SYDNEY (Reuters) – Australia skipper Steven Smith has stressed there will be no let up when they play the fifth and final one-day international against an Indian side staring at a series whitewash on Saturday.
The Australians stretched their one-day win streak to 18 matches after a stunning India collapse in the fourth one-day on Wednesday allowed the hosts to claim a 25-run victory.
Smith said he was pleased with his side’s displays and was keen to wrap up a 5-0 series sweep before the three-match Twenty20 series begins next week.
“We’ve played some very good cricket against them of late,” Smith said on Friday.
“We dominated them when they were out here last summer, we beat them in the World Cup semi-final and we’re up 4-0 so we’re in a good spot.
“Hopefully we can top it off tomorrow with a 5-0 whitewash.”
India have not beaten Australia in any format since 2013. The tourists looked like ending that barren run when they were on 277 for one, chasing 349 for victory, only to lose their last nine wickets for 46 runs in Canberra.
India’s chances of victory in Sydney on Saturday could be aided by the absence of Glenn Maxwell, who was struck on the knee during Wednesday’s win.
The all-rounder went on to hit a crucial quick fire 41 at the end of the Australian innings to help post a winning target.
“He might have had something with his hamstring as well,” Smith said of Maxwell’s ailments.
“We’ll wait and see how he pulls up and see how the team goes from there.”
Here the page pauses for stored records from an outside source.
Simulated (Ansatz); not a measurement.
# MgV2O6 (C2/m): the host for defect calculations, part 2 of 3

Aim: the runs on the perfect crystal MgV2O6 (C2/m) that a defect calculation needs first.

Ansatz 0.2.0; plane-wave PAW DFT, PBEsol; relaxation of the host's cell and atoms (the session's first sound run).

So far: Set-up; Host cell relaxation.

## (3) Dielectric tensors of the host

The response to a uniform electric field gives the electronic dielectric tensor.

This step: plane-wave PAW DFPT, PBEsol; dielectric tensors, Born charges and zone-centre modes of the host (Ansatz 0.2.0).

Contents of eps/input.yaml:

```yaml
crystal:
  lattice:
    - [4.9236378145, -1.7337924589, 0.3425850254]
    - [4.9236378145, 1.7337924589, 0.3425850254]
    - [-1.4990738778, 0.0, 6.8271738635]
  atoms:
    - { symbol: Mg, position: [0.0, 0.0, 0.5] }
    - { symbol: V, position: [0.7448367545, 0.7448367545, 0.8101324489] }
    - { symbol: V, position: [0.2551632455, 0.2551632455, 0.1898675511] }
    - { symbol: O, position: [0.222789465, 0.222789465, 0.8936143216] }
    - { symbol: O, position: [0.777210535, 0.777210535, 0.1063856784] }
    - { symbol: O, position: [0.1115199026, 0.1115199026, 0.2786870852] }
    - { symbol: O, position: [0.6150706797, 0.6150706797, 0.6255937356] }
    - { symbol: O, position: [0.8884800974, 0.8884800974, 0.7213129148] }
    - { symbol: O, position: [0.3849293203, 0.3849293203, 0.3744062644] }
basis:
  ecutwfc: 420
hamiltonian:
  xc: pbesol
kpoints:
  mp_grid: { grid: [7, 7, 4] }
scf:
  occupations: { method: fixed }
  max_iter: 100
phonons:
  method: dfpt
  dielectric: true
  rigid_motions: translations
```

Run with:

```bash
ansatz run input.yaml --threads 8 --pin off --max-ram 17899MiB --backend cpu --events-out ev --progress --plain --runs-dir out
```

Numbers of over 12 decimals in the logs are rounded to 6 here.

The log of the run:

The ODI series has seen the two sides score close to 2500 runs combined with little help for both the fast and spin bowlers.
The test matches against New Zealand and West Indies also saw the 500-run mark breached on several occasions and Smith said he was “disappointed” with the docile surfaces at home.
“It’d be nice if the wickets that traditionally have a little bit more pace and bounce in them, the WACA and Gabba, were able to bring back those characteristics,” Smith said.
“I’ve been a little bit disappointed with the way they’ve played throughout the whole summer in the two test matches against New Zealand on those respective pitches.
“The wickets didn’t have a great deal of pace and bounce to them which we naturally see. It’d be great if that was brought back. I think that’ll make it a little bit more even between bat and ball.”